Today, we are witnessing the rise of one of the biggest collective actions to protect water at the Standing Rock Sioux Nation at Cannon Ball, North Dakota. Hundreds of indigenous nations and their supporters are opposing the Dakota Access Pipeline Project (DAPL), a project of Energy Transfer Partners, planned to have the capacity to transport at least 570,000 barrels of oil a day across four states from the Bakken Oil Fields in North Dakota to Patoka, Illinois. The project is estimated to be more than half complete at a cost of $3.7 million. In addition to Standing Rock, there has also been strong opposition to the pipeline by a coalition of organizations in Iowa where dozens have been arrested for protesting the pipeline. Iowa farmers have sued to object to the use of eminent domain to make way for the pipeline through their property.

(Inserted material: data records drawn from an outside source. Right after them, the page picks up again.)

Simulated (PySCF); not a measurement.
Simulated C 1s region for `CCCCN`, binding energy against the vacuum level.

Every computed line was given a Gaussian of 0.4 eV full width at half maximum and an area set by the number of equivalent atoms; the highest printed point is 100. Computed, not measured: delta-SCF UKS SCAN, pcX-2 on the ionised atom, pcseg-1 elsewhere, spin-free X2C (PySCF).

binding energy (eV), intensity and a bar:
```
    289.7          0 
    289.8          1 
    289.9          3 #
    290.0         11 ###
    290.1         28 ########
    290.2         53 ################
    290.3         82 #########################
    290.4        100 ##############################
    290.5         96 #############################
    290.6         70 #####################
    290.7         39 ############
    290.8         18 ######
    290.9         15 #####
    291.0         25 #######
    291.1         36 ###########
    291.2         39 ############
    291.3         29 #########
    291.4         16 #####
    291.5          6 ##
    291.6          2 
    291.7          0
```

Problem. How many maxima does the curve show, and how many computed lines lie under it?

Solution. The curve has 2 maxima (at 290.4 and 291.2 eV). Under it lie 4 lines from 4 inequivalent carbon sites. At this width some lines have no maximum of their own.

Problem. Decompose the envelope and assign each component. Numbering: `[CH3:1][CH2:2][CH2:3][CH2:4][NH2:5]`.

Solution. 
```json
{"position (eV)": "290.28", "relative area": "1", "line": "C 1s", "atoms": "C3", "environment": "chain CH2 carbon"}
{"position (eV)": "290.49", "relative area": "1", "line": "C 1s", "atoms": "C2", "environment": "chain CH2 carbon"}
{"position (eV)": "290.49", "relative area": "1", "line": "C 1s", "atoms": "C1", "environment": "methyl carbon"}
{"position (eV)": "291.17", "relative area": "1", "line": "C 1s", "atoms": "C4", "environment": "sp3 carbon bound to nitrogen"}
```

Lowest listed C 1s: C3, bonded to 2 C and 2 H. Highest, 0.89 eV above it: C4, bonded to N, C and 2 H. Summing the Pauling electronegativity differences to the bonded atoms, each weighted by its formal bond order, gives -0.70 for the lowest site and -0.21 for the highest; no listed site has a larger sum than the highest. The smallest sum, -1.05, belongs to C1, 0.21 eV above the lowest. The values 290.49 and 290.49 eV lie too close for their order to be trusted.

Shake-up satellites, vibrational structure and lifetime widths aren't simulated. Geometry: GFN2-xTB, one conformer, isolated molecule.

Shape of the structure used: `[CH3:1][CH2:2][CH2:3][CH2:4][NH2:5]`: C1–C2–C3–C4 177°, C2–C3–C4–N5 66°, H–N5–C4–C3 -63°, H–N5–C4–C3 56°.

The construction on the pipeline started in May with permits from regulatory agencies in states along the route. However, the project is under litigation over permitting by the Army Corp of Engineers, which has jurisdiction over those portions of the pipe that cross bodies of water. For the Missouri River Crossing, the Corps determined that the pipeline would have “no significant impact” on the environment and therefore waived the requirement for a detailed Environmental Impact Statement. Furthermore, the Corp used an expedited permitting process, National Permit Process No. 12, rather than the more rigorous 404 permit. Another complication was that the Corps issues a verification to bore underneath Lake Oahe before granting the easement to cross the lake.

The Standing Rock Sioux Tribe sued the Army Corp of Engineers in federal court over a lack of compliance with the National Historic Preservation Act and adequate consultation with the tribe in the granting of the permit. In September, a federal judge denied the tribe’s request for an injunction and the tribe immediately appealed. At the same time, the Army halted further work on that section of the pipeline to review past permitting decisions. Although construction is proceeding in other stretches of the pipeline, the crossing of the Missouri River is on hold pending the ongoing litigation with the Standing Rock Sioux Tribe. A hearing is pending on the appeal for November but the litigation could go on over a year.

Besides crossing the Missouri River, the pipeline has another 209 river crossings. Opponents to the pipeline have raised concerns about the potential for leaks in the pipeline, which could contaminate communities, farms, rivers, and aquifers for millions of people. Communities have cause to be concerned about pipeline leaks. As recently as September 2016, a pipeline leak spilled 360,000 gallons of gas in Shelby County, Alabama. In 2011, a pipeline beneath the Yellowstone River in Montana leaked spilling 63,000 of crude oil leaving pollution along an 85 mile stretch of the river. A more recent spill in the same area contaminated the water supply for the community of Glendive, Montana. In the case of the Yellowstone River, Exxon Mobile paid a settlement of $12 million for cleanup activities but local communities are left to wonder if their river and drinking water are safe.

In the case of the Standing Rock, if the pipeline were to fail for even one hour, the flow of the pipeline could potentially result in a spill of an estimated 822,498 gallons. Downstream communities on in the Standing Rock Sioux nation would be immediately affected but millions of communities downstream who rely on the Missouri would also be affected by the contamination if a leak would occur.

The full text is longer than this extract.